Next summer, the German shipping company Beluga plans unassisted sailing through the Northeast Passage, thus pushing the borders in Arctic shipping. Almost at the same time, rescue services from all the four countries in the Barents Region will assemble for the “Barents Rescue 2009”, a major Arctic oil spill rehearsal.

Location

The rapidly melting Arctic ice is now gradually opening up for summer sailing both through the Northeast and Northwest Passages. The Beluga company intends take the chance and sail without icebreaker assistance through the Northeast Passage already next summer, newspaper Dagens Næringsliv reports.

As a matter of fact, the German company wanted to send a ship along the route already this year, but did not manage to get the necessary approval from Russian authorities in time. Company director Niels Stolberg now says to newspaper TradeWinds that “we will try to use economically attractive sea route in the middle of 2009”.

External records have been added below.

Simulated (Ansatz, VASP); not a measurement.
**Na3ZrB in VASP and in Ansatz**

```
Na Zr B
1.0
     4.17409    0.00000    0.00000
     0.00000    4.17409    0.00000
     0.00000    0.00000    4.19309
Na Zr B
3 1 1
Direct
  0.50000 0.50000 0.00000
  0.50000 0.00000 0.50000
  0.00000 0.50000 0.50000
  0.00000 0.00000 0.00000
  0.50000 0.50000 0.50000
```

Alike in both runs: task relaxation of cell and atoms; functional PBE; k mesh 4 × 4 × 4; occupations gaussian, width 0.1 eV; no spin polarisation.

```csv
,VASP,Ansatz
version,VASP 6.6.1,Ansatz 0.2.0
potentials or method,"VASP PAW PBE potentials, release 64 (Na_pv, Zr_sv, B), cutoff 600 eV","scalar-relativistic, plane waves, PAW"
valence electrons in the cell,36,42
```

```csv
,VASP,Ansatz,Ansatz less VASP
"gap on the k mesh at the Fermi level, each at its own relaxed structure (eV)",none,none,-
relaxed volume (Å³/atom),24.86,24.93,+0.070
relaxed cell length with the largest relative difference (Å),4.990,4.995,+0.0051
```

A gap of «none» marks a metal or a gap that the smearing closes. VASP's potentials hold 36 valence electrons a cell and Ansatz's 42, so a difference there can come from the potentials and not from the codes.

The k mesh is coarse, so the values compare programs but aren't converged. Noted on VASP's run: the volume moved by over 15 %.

Shipping along the Northern Sea Route will cut sailing distances from Bremen, Germany, to Shanghai with as much as 3200 nautical miles.

Risky business

The shipping operation will however be far from safe. Despite the thinner Arctic ice layers, the ships could get stuck in ice, and assistance from Russian rescuers might be both unreliable and far away.

Similarly risky is the environmental consequences of an oil spill in the area. A wrecked tanker in a far away spot could pose a major hazard to the vulnerable Arctic environment.

Barents Rescue

Over the last few years, shipping in the Barents Sea has surged following the development of Russian export terminals along the country’s northern coast. The Arctic shipping operations will in the years to come only continue to increase as industrial activities pick pace and the Arctic ice vanishes.

The challenges following the Arctic shipping will be the focus of next year’s “Barents Rescue” rehearsal. The “Barents Rescue – 2009” will be organised by Russian authorities in the oil export terminal of Varandey, a key port for shipping of Russian oil from the resource-rich Timan-Pechora province. Together with colleagues from Norway, Finland, Sweden, as well as the USA and Canada, the organisers of the event will focus on the scenario of a wrecked tanker threatening the environment of the Nenets Autonomous Okrug.

The rehearsal will be held in highly authentic environments. The port of Varandey, the Lukoil controlled export terminal which opened this year, will itself be one of the possible threats to the Arctic environment. The terminal, located 23 km off the coast of the Nenets AO, will be connected land-based facilities with a pipeline. Terminal capacity is 12 million tons of oil per year.

The oil will all be shipped by ice-protected tankers to storage facilities in Murmansk, from where it subsequently is shipped to foreign recipients.